Second, their ruling ignores the fact that, prior to implantation in a uterus, an embryo cannot be nurtured to birth as a fully viable human being. Apparently they argue that its potential to become an actual human gives it all the rights of persons under our laws. That defies logic. As a comparison, let’s say that, because books can be protected under copyright law, the alphabet itself should be similarly protected. After all, the alphabet has the potential of becoming a written text. But that’s true only if the letters are “nurtured” into words, sentences, paragraphs, and finally “birthed” into a finished product. It’s ridiculous to consider random letters of the ABCs as worthy of legal protection. But it’s no more ridiculous than labeling embryos as “human beings.”

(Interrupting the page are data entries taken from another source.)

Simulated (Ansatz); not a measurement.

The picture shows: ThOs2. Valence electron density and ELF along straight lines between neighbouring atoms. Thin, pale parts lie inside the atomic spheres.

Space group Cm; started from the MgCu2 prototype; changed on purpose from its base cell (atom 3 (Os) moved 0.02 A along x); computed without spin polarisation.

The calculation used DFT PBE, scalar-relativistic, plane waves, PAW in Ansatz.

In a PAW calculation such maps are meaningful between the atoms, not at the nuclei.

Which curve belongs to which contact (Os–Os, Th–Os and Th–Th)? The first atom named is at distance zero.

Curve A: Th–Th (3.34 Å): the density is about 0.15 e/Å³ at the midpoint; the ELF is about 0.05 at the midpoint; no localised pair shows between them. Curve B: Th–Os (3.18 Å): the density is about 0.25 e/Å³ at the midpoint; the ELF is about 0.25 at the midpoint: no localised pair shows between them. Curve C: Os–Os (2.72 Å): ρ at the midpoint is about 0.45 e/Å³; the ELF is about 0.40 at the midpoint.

Third, bringing a child into the world is obviously the goal of IVF. When the usual ways of engendering a new life have failed, couples undergo the arduous, invasive, prolonged, and expensive process that produces embryos, hoping against hope that one of them will implant in a woman’s womb and begin the path to viability and eventual birth. Other embryos are not viable. No implantation, no child — it’s that plain and simple.

Finally, respect and compassion toward couples yearning to be loving parents must be top priority in this fraught situation. Rigid ideology cannot be allowed to prevail over their rights as fellow citizens in the United States.